Do you set (expand) the fitting by tightening the hex stud prior to joining with the other piece of wood or do you just tighten the screw?

Looks like tightening the screw would tug the hex stud as the screw tries to get to the bottom of the depression in the stud but that seems a pretty indirect and weak way to set the fitting’s wings.
 
Michael Kellough said:
[member=44099]Cheese[/member]  Thanks for the info. Don’t know much about these fittings yet.

Do you set (expand) the fitting by tightening the hex stud prior to joining with the other piece of wood or do you just tighten the screw?

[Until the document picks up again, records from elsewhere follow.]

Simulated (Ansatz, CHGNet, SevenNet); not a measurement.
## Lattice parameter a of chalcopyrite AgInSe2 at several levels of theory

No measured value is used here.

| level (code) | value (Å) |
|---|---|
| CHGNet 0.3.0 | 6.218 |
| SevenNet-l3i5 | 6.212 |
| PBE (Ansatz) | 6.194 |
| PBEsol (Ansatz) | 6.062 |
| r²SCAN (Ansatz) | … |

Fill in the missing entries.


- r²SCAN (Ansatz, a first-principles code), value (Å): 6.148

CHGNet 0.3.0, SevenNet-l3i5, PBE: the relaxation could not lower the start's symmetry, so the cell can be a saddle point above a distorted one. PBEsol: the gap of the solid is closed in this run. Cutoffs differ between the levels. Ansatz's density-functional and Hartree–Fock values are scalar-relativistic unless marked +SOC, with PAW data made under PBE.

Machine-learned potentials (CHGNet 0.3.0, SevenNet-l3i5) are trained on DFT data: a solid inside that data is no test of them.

Looks like tightening the screw would tug the hex stud as the screw tries to get to the bottom of the depression in the stud but that seems a pretty indirect and weak way to set the fitting’s wings.
You have to domino out the mortise, then drill.  After drilling you can set the fitting into the mortise.  I've found that you should make sure to give it an extra tap; otherwise it can pull out a bit proud the surface.  At that point, you can put the hex stud in that receives the set screw, and it pulls on the keystone-like anchor spreading the wings.  They are in very solidly at that point, and will not come out without damaging the surrounding wood.

I've found it a bit annoying that you can not safely remove the hex stud, because the keystone might get lost in the mortise and you'll not be able to put it back.  It would be much nicer if there was something in back that would retain it in an approximate position; so that you could assemble then knock things down without having the hardware sticking out.
 
[member=63643]cpw[/member]  “I've found it a bit annoying that you can not safely remove the hex stud, because the keystone might get lost in the mortise and you'll not be able to put it back.  It would be much nicer if there was something in back that would retain it in an approximate position; so that you could assemble then knock things down without having the hardware sticking out.”

Shove a scrap of polyurethane foam in the mortise first?
 
Michael Kellough said:
[member=63643]cpw[/member]  “I've found it a bit annoying that you can not safely remove the hex stud, because the keystone might get lost in the mortise and you'll not be able to put it back.  It would be much nicer if there was something in back that would retain it in an approximate position; so that you could assemble then knock things down without having the hardware sticking out.”

Shove a scrap of polyurethane foam in the mortise first?
That might work, and you don't always lose the keystone, but I did had to one with needle nose pliers at one point and it wasn't fun.  It just seems for $2.20 a piece they could have a made it more reusable without needing extra steps.

I've built a few things with them and am very happy with how well they hold, the ease/speed of installation, and the finished look.  The ability to lose that keystone is the only gripe I have with them.
 
Michael Kellough said:
Do you set (expand) the fitting by tightening the hex stud prior to joining with the other piece of wood or do you just tighten the screw?

Looks like tightening the screw would tug the hex stud as the screw tries to get to the bottom of the depression in the stud but that seems a pretty indirect and weak way to set the fitting’s wings.

[member=297]Michael Kellough[/member] I'm not using the expandable connectors in this application. I'm using the KV-LR32 connector to attach face frames that may need to be removed for access in the future.